Wednesday, September 2, 2015

“Aristocrats: Caroline, Emily, Louisa, and Sarah Lennox, 1740-1832”, by Stella Tillyard


412 pages, The Noonday Press, ISBN-13: 978-0374524470

Aristocrats: Caroline, Emily, Louisa, and Sarah Lennox, 1740-1832 by Stella Tillyard is a joint biography of the fabulous Lennox sisters – but the Lennox sisters aren’t just any aristocrats; oh, no, seeing as they are the great-grand daughters of Charles II and his mistress Louise Renée de Penancoët de Kérouaille, Duchess of Portsmouth, this made them the crème de la crème of aristocrats. Their story, spanning almost the whole of the 18th Century, is one of one of the noblest families in England and the changes that they see in their collected lifetime. As Tillyard demonstrates, the sisters grow up in a world of immense privilege. From childhood, they are surrounded by servants and family members; both their parents were courtiers to George II, so consequently they grew up around the Royal Family, waiting for the time with they, too, will make their debut and take their place amongst the elite of the country.

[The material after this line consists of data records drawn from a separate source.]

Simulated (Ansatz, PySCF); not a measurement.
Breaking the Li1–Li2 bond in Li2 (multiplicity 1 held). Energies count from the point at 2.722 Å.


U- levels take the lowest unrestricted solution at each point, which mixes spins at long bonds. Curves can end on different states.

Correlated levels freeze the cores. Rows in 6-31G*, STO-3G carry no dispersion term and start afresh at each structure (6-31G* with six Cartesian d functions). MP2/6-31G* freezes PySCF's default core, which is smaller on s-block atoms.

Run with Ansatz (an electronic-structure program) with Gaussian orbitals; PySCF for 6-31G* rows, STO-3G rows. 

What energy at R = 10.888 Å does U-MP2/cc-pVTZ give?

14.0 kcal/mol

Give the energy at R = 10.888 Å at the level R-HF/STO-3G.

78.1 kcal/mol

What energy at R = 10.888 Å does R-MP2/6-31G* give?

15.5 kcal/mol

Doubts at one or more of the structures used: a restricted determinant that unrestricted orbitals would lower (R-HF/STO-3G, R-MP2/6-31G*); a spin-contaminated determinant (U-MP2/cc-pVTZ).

They are also brought up with the romantic story of how their parents arranged marriage turned into a love match. The girl’s father, the second Duke of Richmond, was married to Lady Sarah Cadogan to pay off a gambling debt between their fathers. Soon after the wedding, the groom, only 18-years-old at the time, took off on a grand tour of Europe, not to return for 3 years. Upon doing so, he attended the theater and was immediately taken by a beauty sitting in one of the boxes, surrounded by admirers – who turned out to be his own wife. With a story such as this swirling about in their brains, it was no wonder that each Lennox sister grew up to expect to have happy marriages and to choose their own husbands – while their parents, of course, felt that since their own marriage was arranged, they knew best for their daughters.

Caroline is the first to rebel. Unmarried at 20, and almost on the shelf, she becomes fascinated by Henry Fox, an atheist, and a former libertine, twenty years her senior, he was no one’s idea of a perfect match, certainly not Caroline’s parents. Although he was a rising politician, he was impoverished. Still, Caroline and Henry fell in love and eloped, leading her parents to refuse to see her. The next sister, Emily, the beauty of the family and the favorite daughter, is pursued by the Earl of Kildare (and future Duke of Leinster), the leading aristocrat in Ireland. He’s no more to her parents liking than Henry Fox. Their chief objection? He was Irish. However, Emily was used to getting what she wanted, and she soon managed to sway her parents to letting her marry the Earl of Kildare at the age of 15. The day after her marriage, with the consent of her husband, Emily hightails it over to her sister Caroline’s house for a reconciliation. It is only after Emily has her first child, that Caroline and her parents are reconciled, although they apparently never warm to her happy and successful marriage to Henry Fox (future Lord Holland). After bearing her first husband 19 children, Emily later scandalizes both the aristocracy and her sisters when she remarries after Leinster’s death to her children’s tutor, a younger Scotsman named William Ogilvie with whom she had been having an affair. Her youngest son, although acknowledged by Kildare, was in fact Ogilvy’s. She and Ogilvie had three children after their marriage. Lady Sarah Lennox, the second youngest, has the longest road to happiness of all the sisters. She arrives back in England at the age of 14, after having spent most of her childhood in Ireland with her sisters Louisa and Cecilia after their parents’ death. The future George III falls in love with her, and her family encourages the idea that a match might be made between the two. But after George becomes King, a more suitable match with the German princess Charlotte of the Duchy of Mecklenburg-Strelitz is arranged. Sarah feels embarrassed and humiliated at the rejection and rushes into marriage with George Bunbury, who turns out to be indifferent and boring, stumbles into a love affair with Lord William Gordon by whom she has an illegitimate child. Ostracized by society after her husband divorces her, Sarah lives in a kind of purgatory with her brother until she finally finds happiness as the wife of a career soldier, George Napier.

The heart of Tillyard’s tale is family: the Lennox family suffers from petty quarrels, jealously and heartbreak, just like any other family; it’s just they are happen to be extremely rich and privileged. The sister’s fight over their parents will, and then later Emily and Caroline are estranged for years over Lady Sarah’s scandalous behavior. Tillyard gives the reader a good idea of what it was like for a woman of that time period, especially if she transgressed the moral codes and got caught – even if she were an aristocrat.